Proposal to spend more on education, less on defence: Two-day conference opens
By Anwar Mansuri
ISLAMABAD, Nov 8: A two-day conference on ‘education as the basis for freedom and democracy’ opened here on Tuesday with its organizers calling for reduction in the country’s military budget and spending more on education.
The speakers were of the view that the problems confronting the public education will remain as long as the literacy level is low, stressing on offering incentives to parents to send their children to school.
The dropout rate is one of the highest in South Asia and educational opportunities are limited, they said.
Pakistan can cut its military spending by half over the next 20 years, said Mr Peter-Andreas Bochmann, Resident Representative of the German political foundation Friedrich Naumann Stiftung (FNSt), the lead organizer.
“I don’t see any real enemies in the neighbourhood and (thus) the necessity to maintain a big army,” he said, adding “India could do the same”.
But the opening session was dominated by laments over the loss of thousands of schoolchildren in the Oct 8 earthquake and, as one organizer called it, “the government’s inability” to deal with the catastrophe.
“The earthquake highlighted an important lesson: the lesson of safety of educational institutions, as many educational building’s have destroyed and many students killed”, Mr Bochmann said.

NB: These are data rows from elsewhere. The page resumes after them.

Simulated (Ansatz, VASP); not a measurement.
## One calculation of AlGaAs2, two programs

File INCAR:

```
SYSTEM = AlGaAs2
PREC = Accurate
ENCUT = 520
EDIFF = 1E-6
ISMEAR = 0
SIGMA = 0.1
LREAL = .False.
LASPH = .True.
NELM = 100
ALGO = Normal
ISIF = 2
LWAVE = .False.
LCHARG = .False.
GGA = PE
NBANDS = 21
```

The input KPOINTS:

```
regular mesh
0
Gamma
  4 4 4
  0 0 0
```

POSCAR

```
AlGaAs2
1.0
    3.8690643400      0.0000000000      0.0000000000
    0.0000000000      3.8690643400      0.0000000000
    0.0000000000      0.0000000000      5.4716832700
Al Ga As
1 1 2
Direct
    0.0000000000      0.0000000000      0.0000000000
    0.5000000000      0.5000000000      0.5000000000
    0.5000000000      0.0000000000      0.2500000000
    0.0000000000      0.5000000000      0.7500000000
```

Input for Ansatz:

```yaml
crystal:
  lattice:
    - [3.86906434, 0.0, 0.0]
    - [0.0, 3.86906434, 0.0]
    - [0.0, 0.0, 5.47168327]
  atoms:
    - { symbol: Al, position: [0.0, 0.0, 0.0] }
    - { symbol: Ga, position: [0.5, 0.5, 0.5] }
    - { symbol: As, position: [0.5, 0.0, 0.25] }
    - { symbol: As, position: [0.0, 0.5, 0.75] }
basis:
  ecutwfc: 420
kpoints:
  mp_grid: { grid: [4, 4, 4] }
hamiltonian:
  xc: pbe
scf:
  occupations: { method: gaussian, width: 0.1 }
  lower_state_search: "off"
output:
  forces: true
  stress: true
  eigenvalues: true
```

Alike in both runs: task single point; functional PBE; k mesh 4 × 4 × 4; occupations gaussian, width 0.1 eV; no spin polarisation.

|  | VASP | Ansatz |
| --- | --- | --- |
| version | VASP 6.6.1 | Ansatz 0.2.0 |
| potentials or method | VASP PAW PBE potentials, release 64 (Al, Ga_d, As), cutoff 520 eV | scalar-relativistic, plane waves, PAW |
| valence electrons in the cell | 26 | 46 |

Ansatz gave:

“If the government had been prepared and acted quickly, many more children could have been saved than foreign rescue teams actually did,” said Anees Jillani of the Society for the Protection of the Rights of the Child (SPARC), one of the organizers of the conference.
Pakistan, he said, prides itself to be a nuclear power but ranks fifth among the countries with “worst education” in the world. Some 13 million children in the country — almost half of them girls — are not going to school at all.
“We spend less than two per cent of our GDP (gross domestic product) on education — that too not properly. What else you can expect when an army general heads the education ministry,” the SPARC official said.
His co-organizer, Asif Khan of the Liberal Forum Pakistan (LFP), however, hailed as “positive” the federal government’s recent decision to double the education budget.
Pakistan’s education system was split three ways and had been deteriorating since 1970s. “This system demands almost total overhaul,” he said.
Government should introduce liberal curricula as had existed until the 1960s, he said. He also recommended offering monetary incentives to parents to send their children to schools and tax cuts to private foundations to encourage them to open schools.
Mr Khan said by diverting funds to universities, the Higher Education Commission did “disservice to basic education”.
The conference is aimed to address host of issues related to the education system, assessing the current political situation with regard to education, teachers training, and examination system.
The experts pointed out that as the dropout rate is one of the highest in South Asia and educational opportunities are limited, the problems will continue to plague the public education system citing the ghost schools and teacher absenteeism issues.
Accentuating on the need of quality education, Director International Academy for leadership, Germany, Mr Jorg Dehnert spoke about his country’s education system and said that nevertheless Germany’s population and work force were highly educated but it needs considerable improvement as well.
In response to a question, Mr Dehnert said, “an estimated 5.2 per cent of Germans between the ages of 25 and 64 participate in training or upgrading courses at any one time, they prefer vocational trainings.”
First secretary of German embassy, Ms Ellen Goelz, said the present curriculum in public schools are not developing the element of free thinking in the minds of younger generation. “Such type of curriculum teaches a narrow approach of history, religion and social norms among the students”, she said stressing on overhauling it.
Those who presented their papers in the first session were Dr Naeem Mohsin from Sudhaar Network, Tariq Rehman from Quaid-i-Azam University, The Learning School’s principal, Ms Nadia Ahmed and Karachi Cambridge School’s principal, Ms Azra Aqeel.
The experts in the second session spoke on curricula, and presented a draft resolution on the issue, stressing the need for reflecting on the curricula and consider whether children in Pakistan are being encouraged to be ideologists or globalists.
These questions need to be deliberated upon keeping in mind the reality of Pakistan’s education system, where there might be a number of options (public, private, non-profit schools, madressahs) but perhaps limited choices.
Politicians, scholars, educationists, teachers, principals, parents, students, youths participated in the conference.